Q: One of my students threatened to stab me and beat me up in the parking lot. My principal wants to allow the student back into school and into my classroom. What can I do?

A: I'm very sorry that you face student threats but pleased you are an Association member and that we can assist you in reporting and documenting the situation.

Your first step should be to call your UniServ Director (UD) for advice and support. Your UD can help you report the student threats to local law enforcement.

Thanks in part to lobbying by VEA, Virginia Code section 18.2-60 was amended, making oral threats to school personnel on school property a Class 1 misdemeanor, and written threats on school grounds, at school sponsored activities, or on school buses a Class 6 felony. 
VEA also lobbied for Virginia Code section 22.1-276.2 requiring each school district to have a policy on "disruptive students."

So it's important to review your local policy with your UD to make sure you provide the required documentation of disruptive behavior and notice to the student's parent or guardian.

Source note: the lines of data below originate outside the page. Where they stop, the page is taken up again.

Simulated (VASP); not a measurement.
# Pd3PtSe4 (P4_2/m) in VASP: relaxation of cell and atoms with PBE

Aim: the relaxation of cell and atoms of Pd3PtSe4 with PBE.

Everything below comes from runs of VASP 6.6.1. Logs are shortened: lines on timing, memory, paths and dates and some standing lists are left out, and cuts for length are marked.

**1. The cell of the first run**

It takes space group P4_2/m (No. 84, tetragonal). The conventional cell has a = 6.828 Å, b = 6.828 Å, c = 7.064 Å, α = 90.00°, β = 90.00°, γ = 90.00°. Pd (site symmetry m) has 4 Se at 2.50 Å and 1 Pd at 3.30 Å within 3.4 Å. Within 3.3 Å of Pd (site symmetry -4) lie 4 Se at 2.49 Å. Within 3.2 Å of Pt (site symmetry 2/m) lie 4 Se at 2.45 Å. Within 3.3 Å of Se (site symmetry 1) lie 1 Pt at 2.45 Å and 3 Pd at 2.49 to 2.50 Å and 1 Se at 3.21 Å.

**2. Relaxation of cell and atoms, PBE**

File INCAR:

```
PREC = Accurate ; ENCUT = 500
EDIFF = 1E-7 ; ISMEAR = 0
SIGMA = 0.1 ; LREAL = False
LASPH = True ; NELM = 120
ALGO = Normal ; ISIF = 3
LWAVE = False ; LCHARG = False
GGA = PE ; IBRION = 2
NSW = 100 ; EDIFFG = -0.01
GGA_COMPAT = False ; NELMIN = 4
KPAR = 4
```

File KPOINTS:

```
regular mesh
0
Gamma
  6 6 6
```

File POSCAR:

Your UD can also help you review your School's Student Code of Conduct and file appropriate disciplinary referrals or reports for violations of that Code. If the Principal has not imposed the penalties specified by the Code of Conduct you might be able to file a grievance against the Principal. If the threatening student receives special education services, you should document concerns about placement and recommendations for change. If the student is not already receiving special education, you might refer the student for screening because threats may indicate some emotional disturbance. Asocial behavior might also give you reason to suspect child abuse that you should document with school officials to trigger reports to the local department of social services.

Finally, your UD can help you explain in writing why you believe the student should be removed from your class, emphasizing concerns about your safety and the safety of other students in your class. Teachers cannot veto student placement or assignment, but you can document your concerns that this student poses a danger.

Thanks for raising an important issue that--unfortunately--also confronts some of your fellow education employees.